Murupara, unlikely tourism destination
Benn Bathgate and photographer Christel Yardley discover the latest big tourism trend is to be found among the pupils of a small-town New Zealand school.
We arrive at Murupara Area School at 9am on Friday, and we’re not alone. There’s Anas Nawahda from Jordan, weighed down by a box with packed hangi. There’s Carlos Fernandez from Spain, Katy Whiting from the United States, Ivana Crnjac from Germany, Liana Redaelli from Switzerland, Thibaud Vaubrurg from France and Owen Meredith from the United Kingdom.
They’re here in what is possibly New Zealand’s least likely tourism spot, to take part in what is undoubtedly one of the country’s most unique tourism offerings, Kohutapu Lodge and Tribal Tours in the eastern provincial settlement, Murupara. The tour is the recent winner of the 2019 Tourism Aotearoa Industry community engagement award and
is changing the mindset of a generation in one of the country’s most deprived areas.

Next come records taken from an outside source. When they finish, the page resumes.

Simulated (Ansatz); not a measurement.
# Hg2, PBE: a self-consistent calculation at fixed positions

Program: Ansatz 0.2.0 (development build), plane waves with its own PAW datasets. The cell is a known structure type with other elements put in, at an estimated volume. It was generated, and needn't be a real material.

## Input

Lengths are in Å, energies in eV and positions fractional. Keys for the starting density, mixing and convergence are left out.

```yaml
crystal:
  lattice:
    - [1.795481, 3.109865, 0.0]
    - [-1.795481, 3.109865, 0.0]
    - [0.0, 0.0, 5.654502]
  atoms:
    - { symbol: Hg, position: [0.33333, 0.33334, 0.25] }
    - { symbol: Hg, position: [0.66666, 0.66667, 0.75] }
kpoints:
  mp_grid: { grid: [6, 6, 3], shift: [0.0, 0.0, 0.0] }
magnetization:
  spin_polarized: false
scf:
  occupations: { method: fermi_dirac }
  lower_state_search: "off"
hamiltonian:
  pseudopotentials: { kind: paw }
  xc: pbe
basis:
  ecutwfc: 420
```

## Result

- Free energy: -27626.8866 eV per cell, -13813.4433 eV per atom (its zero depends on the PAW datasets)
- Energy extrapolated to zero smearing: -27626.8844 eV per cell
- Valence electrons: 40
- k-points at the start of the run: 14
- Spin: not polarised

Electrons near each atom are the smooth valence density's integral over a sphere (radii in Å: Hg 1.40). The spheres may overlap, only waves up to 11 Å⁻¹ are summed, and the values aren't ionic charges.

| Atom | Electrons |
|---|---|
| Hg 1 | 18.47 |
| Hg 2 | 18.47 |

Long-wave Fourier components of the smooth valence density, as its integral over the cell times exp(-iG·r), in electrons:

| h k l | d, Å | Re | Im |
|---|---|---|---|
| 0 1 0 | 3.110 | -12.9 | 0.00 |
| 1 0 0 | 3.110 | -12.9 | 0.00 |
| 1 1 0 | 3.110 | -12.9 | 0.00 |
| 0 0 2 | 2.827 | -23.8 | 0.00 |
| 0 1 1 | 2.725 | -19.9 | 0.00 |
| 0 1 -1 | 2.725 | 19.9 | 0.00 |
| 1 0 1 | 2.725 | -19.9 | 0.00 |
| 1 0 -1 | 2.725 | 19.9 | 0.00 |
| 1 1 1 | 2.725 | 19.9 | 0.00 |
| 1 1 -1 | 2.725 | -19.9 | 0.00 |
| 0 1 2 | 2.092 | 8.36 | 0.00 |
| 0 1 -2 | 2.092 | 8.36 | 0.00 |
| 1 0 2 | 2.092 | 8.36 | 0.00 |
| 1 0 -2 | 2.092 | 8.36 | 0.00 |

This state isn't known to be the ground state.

Today’s part of the tour is simple. Visitors have come to the school to meet about 50 children.
The tourists will tell them something about themselves, the country they’re from and answer any questions before splitting up into smaller groups to talk, play and share their stories.
While they’re armed with the huge box of hangi meals (since the tourism venture’s inception the school has received 20,000 of these meals) thanks to food left over from the previous day’s meal at the tourists’ accommodation at Kohutapu Lodge, they’re doing more than filling pukus. They’re expanding minds.
As the guests line up, the children perform haka and waiata before the introductions begin. Fernandez, from Spain teaches the children, ‘‘hola’’. Whiting, a US citizen but resident of Jordan, teaches them the same greeting in Arabic.
And on it goes until the children, well behaved and respectful but obviously buzzing with excitement, get to ask their questions. Do you any of you get to eat snails? What do they taste like?
Over the next hour small groups of children converge around the international guests, peppering them with questions about their lives, their jobs, their thoughts on New Zealand. Sometimes though, it’s just horseplay.
Vaubrurg, sweat glistening on his forehead after an outside workout on the climbing frame, says he’s travelled widely and the tour is unlike anything else he’s either seen or done. It’s the best way to learn the real culture, he says.
He’s not alone. ‘‘Usually it’s take a photo and off again. This is a real life experience meeting people,’’ says Crnjac, who is a teacher in Germany and has a special interest in seeing how children are educated in New Zealand.
‘‘One hour is just too short. I would like to stay for a day or two.’’
Nawahda was moved by the potted history of Murupara, delivered candidly by Enah earlier in the tour, but was happy to see the children ‘‘reignite their love for their culture’’.
The benefits are mutual, however, with teacher Miriama ItiWhite saying the tour had a ‘‘huge impact’’ on the pupils.
‘‘Most of the kids don’t get to meet and mingle with people from around the world, some don’t get out of Murupara much,’’ she says.
‘‘I know it’s opening their eyes to the world. They bounce topics off them and its good for ideas.’’
Principal Angela Sharples is even more convinced about the positive impact these hour-long Friday sessions saying they boosts the children’s confidence and language skills, and instils pride in the children and the Ngati Manawa iwi. It’s changed their aspirations – once upon a time they only extended to a sporting career – and improved their performances.
Murupara was described in an Otago University research paper by Ann Pomeroy as a community that exemplified how whanau who maintained their cultural identity persevered and coped in the face of extreme adversity, including famines, floods, epidemics and even volcanic eruption. It scored a 10 – the highest – on the 2013 deprivation index, and the town unemployment rates.
As the hour draws to a close, so too does the first and only groan from the children.
It’s time for their guests to leave, but it’s not a quick goodbye.
There’s a flurry of selfies that need to be taken, with Crnjac practically mobbed and almost disappearing under a tumble of limbs, grins and thumbs up.
‘‘I’m taking all of them with me,’’ she says, before reluctantly bidding farewell.
Nadine ToeToe, co-director of Kohutapu Lodge and Tribal Tours alongside husband Karl, describes the venture as ‘‘real life tourism’’ and believes it’s occupying the same space as ecotourism. She says it’s created jobs and injected cash into the small community through the money has high the guests shops.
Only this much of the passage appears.